The purpose of this study was to develop a computer simulation of a forward, full twisting dive in the layout position. The results of this simulation would indicate whether the twisting rotation observed in a dive could be completely produced by the counter rotation of the diver's arms or whether part of his twisting rotating would have to be produced at takeoff.

The computer program, which simulated the airborne phase of a twisting dive was developed using a 4x4 matrix transformation technique. In the diving simulation the diver's body was modelled as a system of five inter-connected spatial linkages. The equations of motion of the 12 degrees of freedom accorded the diver's body were derived using Lagrangian mechanics.
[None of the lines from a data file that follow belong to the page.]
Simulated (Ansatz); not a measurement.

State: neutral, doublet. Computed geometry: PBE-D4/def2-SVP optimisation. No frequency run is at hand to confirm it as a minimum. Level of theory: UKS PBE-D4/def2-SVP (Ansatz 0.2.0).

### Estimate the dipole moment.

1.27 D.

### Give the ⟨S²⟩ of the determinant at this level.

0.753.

The computer program was validated by comparing its results with those results generated by computer programs based upon force-mass-acceleration analyses. The 4x4 matrix program is not limited to only simulating twisting dives. Tt can be employed to model any mechanical system where there is at most one point of contact between the system and its environment.

The computer program predicted the translational and angular orientation of the diver's trunk-head-legs segment during the flight phase of his dive. The input data required by the program included the diver's body segment and intial takeoff parameters, and the motion of his arms, as measured relative to his trunk-head-legs segment. The diver's initial takeoff parameters were the somersaulting angle and angular velocity and the translational velocity of his L runk-head-legs segment at takeoff. Two sets of values for each of the diver's initial takeoff parameters were obtained from a search of the available literature on diving.

The arm motions employed in the diving simulations were modelled as sine functions. The angular displacements of the six degrees of freedom assigned to a diver's arms were obtained by filming two competitive divers' mimicking their twisting arm motions on dry land. The temporal data designating when the divers initiated and ceased their six arm motions were obtained from films of the divers performing their twisting dives from a one meter spring board.

There were eight separate dives simulated in this research project. Only one set of body segment parameters and arm motions were utilized in simulating all eight twisting dives.

The differences in the somersaulting, rolling, and twisting angular displacements of the simulated divers' trunk-head-legs segments at water contact were explained in terms of the divers' angular momenta. Once a diver was airborne, his absolute angular momentum had to be conserved. The relative motion of the diver's arms caused his trunk-head-legs segment to experience a rolling rotation. The diver's angle of roll reoriented his body so that his absolute angular momentum, which was determined at the instant of takeoff, produced both somersaulting and twisting rotations.

Although none of the divers simulated in this research project attained the correct somersaulting, rolling, and twisting angular displacements at water contact, the computer results did indicate that given the correct takeoff parameters and arm motions, a diver could perform a forward, full twisting dive in the layout position through the counterrotation produced by his arms. The diver's final somersaulting angular displacement was a function of his somersaulting angle and angular velocity at takeoff and his time of flight, which depended upon his translational velocity at takeoff. The change in the magnitude of the diver's roll angle was due to the angular velocities of his arms and the amount of twist he exhibited. The diver's final twisting angular displacement was a function of his somersaulting angular velocity at takeoff (i.e., his absolute angular momentum) and his angle of roll. For a diver to attain both a 0.0 rad angle of roll and a 6.3 (2 π) rad angle of twist at splashdown, he had to hold his wrap position until he had a twist angle greater than 4.7 (3 π/2) rad.